Symantec calls for more unity

Symantec believes storage managers should dump point data protection and archiving products and turn to a new line of software it’s about to roll out.

Under a strategy dubbed Storage United, the firm says it will release new products and services allowing users to control storage across different arrays from one platform.

Its first offering, NetBackup 6.5, will include some of the capabilities, with new storage management and archiving wares coming this fall and early next year.

“Storage United is going to let [managers] unite their storage platform, their storage administration and unite storage with their businesses,” said Matt Fairbanks, senior director of product marketing for Symantec’s data centre marketing group.
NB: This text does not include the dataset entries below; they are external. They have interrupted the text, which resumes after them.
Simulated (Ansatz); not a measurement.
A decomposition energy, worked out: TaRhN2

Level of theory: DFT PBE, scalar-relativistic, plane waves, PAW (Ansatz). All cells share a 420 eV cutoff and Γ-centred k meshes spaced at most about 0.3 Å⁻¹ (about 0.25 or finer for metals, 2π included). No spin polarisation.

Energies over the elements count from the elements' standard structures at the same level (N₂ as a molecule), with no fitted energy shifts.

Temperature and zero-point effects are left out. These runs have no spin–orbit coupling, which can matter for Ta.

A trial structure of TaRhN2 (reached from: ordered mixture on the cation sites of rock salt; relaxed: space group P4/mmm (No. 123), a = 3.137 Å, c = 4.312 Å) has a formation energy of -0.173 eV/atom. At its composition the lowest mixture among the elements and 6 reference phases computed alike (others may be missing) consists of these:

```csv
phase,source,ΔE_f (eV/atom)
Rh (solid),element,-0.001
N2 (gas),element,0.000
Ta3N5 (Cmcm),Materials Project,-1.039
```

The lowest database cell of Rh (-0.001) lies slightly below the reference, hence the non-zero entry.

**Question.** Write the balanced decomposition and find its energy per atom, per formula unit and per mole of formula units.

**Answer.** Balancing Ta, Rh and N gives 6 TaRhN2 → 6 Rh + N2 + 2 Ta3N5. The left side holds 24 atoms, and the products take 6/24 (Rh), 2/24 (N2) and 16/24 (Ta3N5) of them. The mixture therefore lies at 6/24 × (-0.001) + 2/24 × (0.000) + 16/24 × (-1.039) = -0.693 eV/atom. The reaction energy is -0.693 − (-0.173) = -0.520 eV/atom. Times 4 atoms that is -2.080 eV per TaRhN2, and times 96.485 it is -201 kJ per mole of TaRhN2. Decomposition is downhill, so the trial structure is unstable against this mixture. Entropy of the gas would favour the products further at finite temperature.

The strategy seems to be a merging of backup-related capabilities Symantec has gained by acquiring Veritas Software.

It’s a new move by Symantec, said Lauren Whitehouse, an analyst at the Enterprise Strategy Group who specializes in data protection, but others have made it first.

IBM’s Tivoli Storage Manager, for example, has integrated backup and archiving for some time, she said, while CommVault has merged backup, archiving and continuous data protection. “In some respects, Symantec is just now catching up,” she said.

On the other hand, she was struck by Symantec’s promise that users of its platform will eventually be able to search for information across all stored data. The company didn’t give her a time when that capability will be available, she said.

Fairbanks said a number of hardware vendors have software that includes intelligent agents to monitor and schedule the operation of their devices. What Symantec aims to do is allow those agents to run under its software through a common interface.

Symantec, he said, doesn’t sell hardware — it has nothing to gain from the strategy. It’s hard for organizations to standardize on a storage vendor, he said, because their software offerings are limited. “It’s very difficult for a large enterprise to trust EMC to manage their HP environment, or to trust IBM to manage their NetApp environment and so forth,” he said.

Storage managers will gain through efficiencies by standardizing on one software company’s platform, he said, which will also give them more leverage with storage hardware vendors.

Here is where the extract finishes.